Below is a sampling of our dedicated faculty who inspire, lead, challenge, and encourage our scholars both in and out of the classroom.  Through dynamic seminar conversation and innovative research collaboration, our faculty mentor students as they grow into the scholars and leaders of the future.

REBECCA SCHINDLER, PH.D., CLASSICAL STUDIES Rebecca Schindler, East College Lawn

She has an A.B. in Classical Languages, and Classical and Near Eastern Art & Archaeology from Wellesley College, and she earned her PhD in Classical Art and Archaeology from the University of Michigan. Her research interests include the archaeology of Greek colonization in South Italy and Sicily, Greek religion, applications of Geographic Information Systems (GIS) in archaeology, and the ethics of cultural heritage. Prof. Schindler has 30 years of field work experience in the Mediterranean having worked on archaeological sites in Tunisia, Cyprus, and Turkey. She is currently the director of the Trasimeno Regional Archaeological Project (TRAP) in Umbria, Italy. Since 2015 many Honor Scholars have participated in TRAP and some have used that research as the basis for their Honor Scholar thesis project. For the Honor Scholar Program, Professor Schindler teaches a First-Year Seminar on the "Archaeology of Democracy" and a 300-level Area Seminar about "Culture in Context and Conflict."

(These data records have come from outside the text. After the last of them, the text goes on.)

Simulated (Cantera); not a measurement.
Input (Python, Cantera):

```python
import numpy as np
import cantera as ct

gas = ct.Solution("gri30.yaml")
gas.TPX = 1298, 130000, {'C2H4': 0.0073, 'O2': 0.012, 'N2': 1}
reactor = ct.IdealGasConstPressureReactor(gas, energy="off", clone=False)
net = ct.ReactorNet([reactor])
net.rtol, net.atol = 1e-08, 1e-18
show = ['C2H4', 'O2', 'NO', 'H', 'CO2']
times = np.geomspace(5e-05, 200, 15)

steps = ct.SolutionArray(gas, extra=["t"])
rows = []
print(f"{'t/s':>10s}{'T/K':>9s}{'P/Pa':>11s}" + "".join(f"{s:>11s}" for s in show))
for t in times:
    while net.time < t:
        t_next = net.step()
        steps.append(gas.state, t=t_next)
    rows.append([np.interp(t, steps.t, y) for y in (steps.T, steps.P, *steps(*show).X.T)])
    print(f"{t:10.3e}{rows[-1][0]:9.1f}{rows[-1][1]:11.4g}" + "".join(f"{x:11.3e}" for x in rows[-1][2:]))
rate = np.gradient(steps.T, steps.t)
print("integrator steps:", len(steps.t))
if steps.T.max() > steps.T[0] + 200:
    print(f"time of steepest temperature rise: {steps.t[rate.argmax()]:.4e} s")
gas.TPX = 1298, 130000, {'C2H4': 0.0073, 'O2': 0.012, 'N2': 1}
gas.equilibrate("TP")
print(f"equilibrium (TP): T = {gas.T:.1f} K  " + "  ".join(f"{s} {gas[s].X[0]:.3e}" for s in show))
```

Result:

He has taught a Law and Economics Honors Scholar course several times and worked closely with many Honor Scholar students over the years. Projects have ranged from colonizing Mars to how winning the NCAA men's basketball tournament affects fund raising (the answer is a lot). Most recently, he supervised a thesis that explored how blockchain technology could be used for real estate transactions (the answer is it's complicated). He believes Honor Scholar students are creative and energetic and passionate. The interdisciplinary nature of the program sends you in many different directions that it is an intellectual roller coaster ride. He says it is a joy to be involved in the Honor Scholar Program.  

ANDREA SUNUNU, PH.D., ENGLISH LITERATURE Andrea Sununu, Office hours with a student

Andrea Sununu earned an A.B. at Mount Holyoke and an A.M. and Ph.D at Brown. Having taught at Mount Holyoke, Swarthmore, Oberlin, and the University of New Hampshire, she arrived at DePauw in 1990. She teaches introductory courses and Early Modern Subjects, including Shakespeare and Milton.  Her most recent senior seminar, "Subverters and Self-fashioners: Revisiting Shakespeare's Sisters Nearly a Century After Woolf," grew out of her research on Katherine Philips (1632-64), whose works she is co-editing for Oxford UP. She has directed 15 Honor Scholar senior theses and served on the examining committees of 45 others. Of the 26 first-year seminars she has taught since 1997, 24 have been in the Honor Scholar program and two in the English Department.  She received an award for Exemplary Teaching in 1993, an inaugural Distinguished Professorship in 1999, a Tucker Distinguished Career Award in 2005, and in 2017 an Oxnam Award for Service and a NACADA Outstanding Faculty Advisor award. Her most recent essay, published in the British online journal _Women's Writing_ (2017), has been republished in _Katherine Philips: Form, Reception and Literary Contexts_ (Routledge, 2018). 

DEEPA PRAKASH, PH.D., POLITICAL SCIENCE Deepa Prakash, East College Lawn

Deepa Prakash's research and teaching interests lie in International Relations-specifically International Security, Political Violence and Terrorism Studies and in comparative counter-terrorism policy. She is interested in non-state actors in world politics, the role of identity in International Relations and the intersection of pop culture and international relations. Her methodological interests lie in qualitative methods. 
She enjoys teaching about international security – and challenging students' conceptions about what security means to them. She also likes to teach international relations theory because this helps students see that their intuitive takes on many issues and situations are actually formed by some sense of how the world hangs together. Once they see that there are fundamentally different ways to approach international relations, they can then interrogate and analyze their own takes more systematically.

NAIMA SHIFA, PH.D., MATHEMATICAL SCIENCES Naima Shifa, at her office desk

The biggest part of my teaching is building connections with my students and creating a community in my classroom. So students know – right away – that they can approach me. I also want students to feel confident that it’s okay to make a mistake. It actually helps them to learn to put more effort into the subject.
My teaching is interdisciplinary; I teach math and my research interest is public health. My students are from every discipline. If you're interested in math, I will show you how to use it in real-life situations. That is my goal. So I think that the interdisciplinary approach at DePauw is a strength and makes us different from others. You can be a math person, but you can also see the beauty of math in any discipline.
The interdisciplinary approach also helps students connect with the world around them and think critically about the society they live in. It gives them the tools to be successful human beings.